“I borrowed the element of fire to compress the depth of time.”
– Ha Chong-Hyun
Kukje Gallery is pleased to present Ha Chong-Hyun, on view from May 29 to August 4, 2019, at the gallery’s Busan space. Comprised of over ten recent works, Ha Chong-Hyun marks the artist’s first solo exhibition in Korea in nearly four years, and his first in Busan. Ha has a long relationship with the Yeongnam region in which Busan and Daegu are located, having been in the group exhibition Renegades in Resistance and Challenge at Daegu Art Museum (2018) and the Busan Biennale (2016, 2008). Best known for his experimentation with paint and commitment to asking, “what is painting?” Ha’s exhibition in Busan focuses on works from his celebrated Conjunction series, with special emphasis on his expanding exploration of color as well as his innovative use of smoke and fire to transform the surface of his paintings.

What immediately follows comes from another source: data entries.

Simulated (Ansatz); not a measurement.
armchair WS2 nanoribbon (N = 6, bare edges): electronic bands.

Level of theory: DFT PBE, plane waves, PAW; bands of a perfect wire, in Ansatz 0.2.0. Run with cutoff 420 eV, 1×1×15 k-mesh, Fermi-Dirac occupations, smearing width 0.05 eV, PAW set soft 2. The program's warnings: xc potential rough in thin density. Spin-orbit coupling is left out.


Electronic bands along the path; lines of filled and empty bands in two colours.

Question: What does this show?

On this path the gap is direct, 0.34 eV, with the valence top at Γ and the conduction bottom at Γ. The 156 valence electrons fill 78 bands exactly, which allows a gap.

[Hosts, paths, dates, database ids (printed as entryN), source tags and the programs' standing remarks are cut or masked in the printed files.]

This commitment to experimentation is a continuation of the work he showed at Kukje Gallery’s Seoul branch in 2015. In that show, Ha introduced a series of Conjunction paintings that utilized a “smoking” technique invented by the artist where thick, sooty smoke is applied to wet paint, leaving exquisite and unpredictable colors. A gasoline-soaked torch is held near the wet painting, allowing the heavy char smoke to naturally saturate the painted surface. This technique was the result of Ha’s desire to replicate colors of nature that cannot be artificially made, revealing the artist’s embracement of chance in his practice. In addition, Ha began utilizing subtle colors reminiscent of traditional Korean roof tiles or giwa, as well as tones evoking brick, soil, and silvergrass. Ha Chong-Hyun will be the artist’s first exhibition in Korea to include large Conjunction paintings made with a new palette including red, blue, and vermillion (a combination of red and orange known as dahongsaek). One recent example of this interest in the symbolic role of color is Conjunction 18-41 (2018) where the artist plays with the subtle correspondence of broad black strokes on the natural hemp to convey not only the somber and rich black palette, but the organic color of a giwa roof that has weathered over time.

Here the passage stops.